I have decided to focus on the common or Eurasian crane (Grus grus) in this first UK Species Spotlight.

Common crane

Common crane
Grus grus grus (Linnaeus, 1758)
Gruidae; Gruiformes; Aves; Chordata
WWT Martin Mere, Lancashire (captive), June 2013.

Formerly widespread in British wetlands, the nominate race of the common crane (G. g. grus) became extinct as a breeding bird in the seventeenth century, due to hunting. It is now present in small numbers in Norfolk, and has been reintroduced to the Somerset Levels. Under the banner of The Great Crane Project, the Wildfowl and Wetland Trust (WWT) and the RSPB are breeding cranes at a Crane School, based at WWT Slimbridge in Gloucestershire. At the Crane School, young cranes are fed and “taught” how to feed by humans masquerading as cranes, using a litter picker dressed as a crane. This prevents the young birds from imprinting on humans and becoming too tame to be considered truly wild.

Common crane

Common crane
WWT Slimbridge, Gloucestershire (captive), September 2011.

Globally however, the common crane is, well, common. The world population, spread across Eurasia, is estimated at around half a million.

Common crane

Common cranes,
Blackbrook Zoo, Staffordshire (captive), June 2013.

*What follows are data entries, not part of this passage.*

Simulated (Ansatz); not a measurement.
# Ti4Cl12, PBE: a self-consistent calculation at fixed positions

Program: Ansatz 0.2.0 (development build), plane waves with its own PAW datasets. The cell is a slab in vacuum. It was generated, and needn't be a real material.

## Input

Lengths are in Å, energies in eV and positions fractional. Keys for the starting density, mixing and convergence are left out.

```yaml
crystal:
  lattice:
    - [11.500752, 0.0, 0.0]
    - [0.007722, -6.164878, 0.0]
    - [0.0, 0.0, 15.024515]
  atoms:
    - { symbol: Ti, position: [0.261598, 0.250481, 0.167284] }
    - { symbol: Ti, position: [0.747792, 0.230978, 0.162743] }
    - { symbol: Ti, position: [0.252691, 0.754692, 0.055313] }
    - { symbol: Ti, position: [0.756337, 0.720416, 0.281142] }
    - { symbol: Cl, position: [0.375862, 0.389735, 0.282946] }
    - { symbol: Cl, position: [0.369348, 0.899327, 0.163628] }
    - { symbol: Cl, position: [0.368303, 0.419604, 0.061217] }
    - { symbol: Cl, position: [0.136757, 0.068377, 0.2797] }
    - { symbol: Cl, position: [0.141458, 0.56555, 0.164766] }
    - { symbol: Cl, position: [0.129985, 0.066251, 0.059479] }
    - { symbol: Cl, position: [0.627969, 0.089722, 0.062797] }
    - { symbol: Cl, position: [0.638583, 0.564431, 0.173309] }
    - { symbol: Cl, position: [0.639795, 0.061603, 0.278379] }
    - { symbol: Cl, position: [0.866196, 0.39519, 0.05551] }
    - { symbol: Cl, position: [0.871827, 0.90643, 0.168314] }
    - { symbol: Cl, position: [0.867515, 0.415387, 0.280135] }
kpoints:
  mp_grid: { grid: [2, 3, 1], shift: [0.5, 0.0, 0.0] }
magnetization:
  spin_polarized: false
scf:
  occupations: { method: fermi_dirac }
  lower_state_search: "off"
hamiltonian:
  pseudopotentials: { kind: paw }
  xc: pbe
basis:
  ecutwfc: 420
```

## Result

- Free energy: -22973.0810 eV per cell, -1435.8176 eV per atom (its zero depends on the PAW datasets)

Common cranes are sombre-coloured, mostly grey, with black, white, and red markings on the head. The most beautiful part of the plumage, in my opinion, is the tail coverts, which droop elegantly to the rear of the bird’s body.

Juvenile common crane

Juvenile common crane
WWT Slimbridge (captive), September 2011.

Cranes are omnivorous, eating whatever small food matter comes their way. They are said to be fond of cranberries, which could indeed be named after cranes.